Van Gogh met other aspiring painters such as Henri de Toulouse-Lautrec, Paul Signac, and Emile Bernard. Along with his brother, van Gogh visited artists' studios, and in November 1887, they met Paul Gauguin, who showed them the vivid and colorful visions of the tropics he had painted during his recent stay in Martinique.

Van Gogh absorbed all these new influences, intent on finding his own mode of expression. But more than anything, he was determined to comprehend and master color.

In Paris, van Gogh enlivened his palette by painting bouquets of flowers in random combinations to study the range of natural hues. In writing to Theo, van Gogh equated color with vitality. "What color is in a picture," he observed, "enthusiasm is in life."

Van Gogh's time in Paris allowed him to rejuvenate his life and advance his art. His exploration of color transformed the way he painted and confirmed his conviction that his passion for art was the essential force in his life. The following pages take you to the paintings van Gogh completed in Paris.

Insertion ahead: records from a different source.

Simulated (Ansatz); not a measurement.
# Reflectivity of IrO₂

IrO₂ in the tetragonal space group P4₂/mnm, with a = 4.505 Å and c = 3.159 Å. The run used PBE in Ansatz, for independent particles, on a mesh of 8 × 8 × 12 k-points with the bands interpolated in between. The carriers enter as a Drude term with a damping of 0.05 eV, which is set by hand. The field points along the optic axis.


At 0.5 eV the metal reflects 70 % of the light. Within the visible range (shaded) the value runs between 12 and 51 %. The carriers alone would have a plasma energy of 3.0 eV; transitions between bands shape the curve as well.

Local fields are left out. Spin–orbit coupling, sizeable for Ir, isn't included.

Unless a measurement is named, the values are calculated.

  • Wheatfield with a Lark: Vincent van Gogh instilled this painting with the sense of spontaneity associated with Impressionism. Learn about Wheatfield with a Lark, which van Gogh painted outside among the fields.
  • A Pair of Shoes: In this still life painting, Vincent van Gogh experimented with color, introducing a deep, rich gold tonality into the somber browns of his palette.
  • Self-Portrait of Vincent van Gogh: Influenced by the Neo-Impressionism approach of artists like Seurat, Vincent van Gogh experimented with pointillism when creating this self-portrait. Learn how van Gogh's unique color combinations heightened the emotional content of the painting.
  • Le Moulin de la Galette: Vincent van Gogh often preferred to paint en plein air -- out of the studio and in natural light. Observe how painting outdoors enriched the color quality in Le Moulin de la Galette.
  • Boulevard de Clichy: Vincent van Gogh again broadened his color palette when creating this painting. Note how van Gogh infuses Boulevard de Clichy with floral hues and jewel tones.
  • Garden with Sunflower: Vincent van Gogh created several studies of sunflowers while living in Paris. Learn how van Gogh used contrasting colors in Garden with Sunflower.
  • Flowers in a Blue Vase: Vincent van Gogh displays a full tonal range of color -- from deep brown to opalescent pinks -- in Flowers in a Blue Vase.
  • Self-Portrait: With its deeply shadowed background, this self-portrait of Vincent van Gogh is reminiscent of Rembrandt. Learn how van Gogh differentiated his series of self-portraits through his use of color.
  • Two Cut Sunflowers: For his experiments with color, Vincent van Gogh often preferred flowers to other subjects. Learn how van Gogh used bold, contrasting colors to explore the full range of yellow in Two Cut Sunflowers.
  • Le Pere Tanguy: Vincent van Gogh painted this Paris art shop proprietor against a backdrop of Japanese prints, which van Gogh collected and admired.

A lone lark soars across the sky in Wheatfield with a Lark. Learn about this Vincent van Gogh painting in the next section.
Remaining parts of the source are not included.